2016-08-01 Thread Austin S. Hemmelgarn

On 2016-08-01 12:19, Chris Murphy wrote:

On Mon, Aug 1, 2016 at 10:08 AM, Austin S. Hemmelgarn
 wrote:



MD and DM RAID handle this by starting kernel threads to do the scrub. They
then store the info about the scrub in the array itself, so you can query it
externally.  If you watch, neither of those commands runs longer than it
takes to start the operation, so there's nothing for systemd to kill.

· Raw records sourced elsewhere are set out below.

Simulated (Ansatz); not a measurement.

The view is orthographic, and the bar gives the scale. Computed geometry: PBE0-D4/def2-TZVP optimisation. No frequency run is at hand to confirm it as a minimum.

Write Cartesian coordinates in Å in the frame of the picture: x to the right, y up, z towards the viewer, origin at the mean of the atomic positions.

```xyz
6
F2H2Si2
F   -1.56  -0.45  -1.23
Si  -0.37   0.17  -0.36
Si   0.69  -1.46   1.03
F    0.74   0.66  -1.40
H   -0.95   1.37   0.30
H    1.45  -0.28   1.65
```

pvmove continues to run and report progress so it can be killed off,
but it only polls for statistics, it's not actually recording them. So
even though it gets killed, subsequent pvmove command shows correct
statistics.
Because all that the pvmove command is doing is polling for statistics. 
It actually works kind of like a scrub, all the actual work is done in 
the kernel, the userspace component just handles reporting.  The 
difference is that the move operation is accounted and mutexed in the 
kernel itself, instead of userspace like scrub does.  This model is 
actually essentially what I think scrub (and balance for that matter) 
should look like, and if implemented right, we could actually store 
scrub results in the FS itself (that is, in the metadata, not in special 
files or anything like that).


So that makes me wonder how btrfs device add and remove will behave,
if issued in a DE which is then logged out of. Those commands do not
return to prompt until they complete.
They work via balance, so they should behave the same as a balance 
command, which means it will likely run part way then get cancelled 
because of the SIGTERM to the userspace component (assuming of course 
that it is still running when you log out).




Replace was implemented the way scrub should have been.  It's done entirely
in the kernel, and the userspace tools just start, stop and check status.
We should just get rid of the whole scrub state file crap and have a way to
query the last scrub status directly from the FS. That would fix this
particular issue, and make scrub more consistent with everything else (and
solve the stale scrub status bug too).


OK, I'll update the bug report.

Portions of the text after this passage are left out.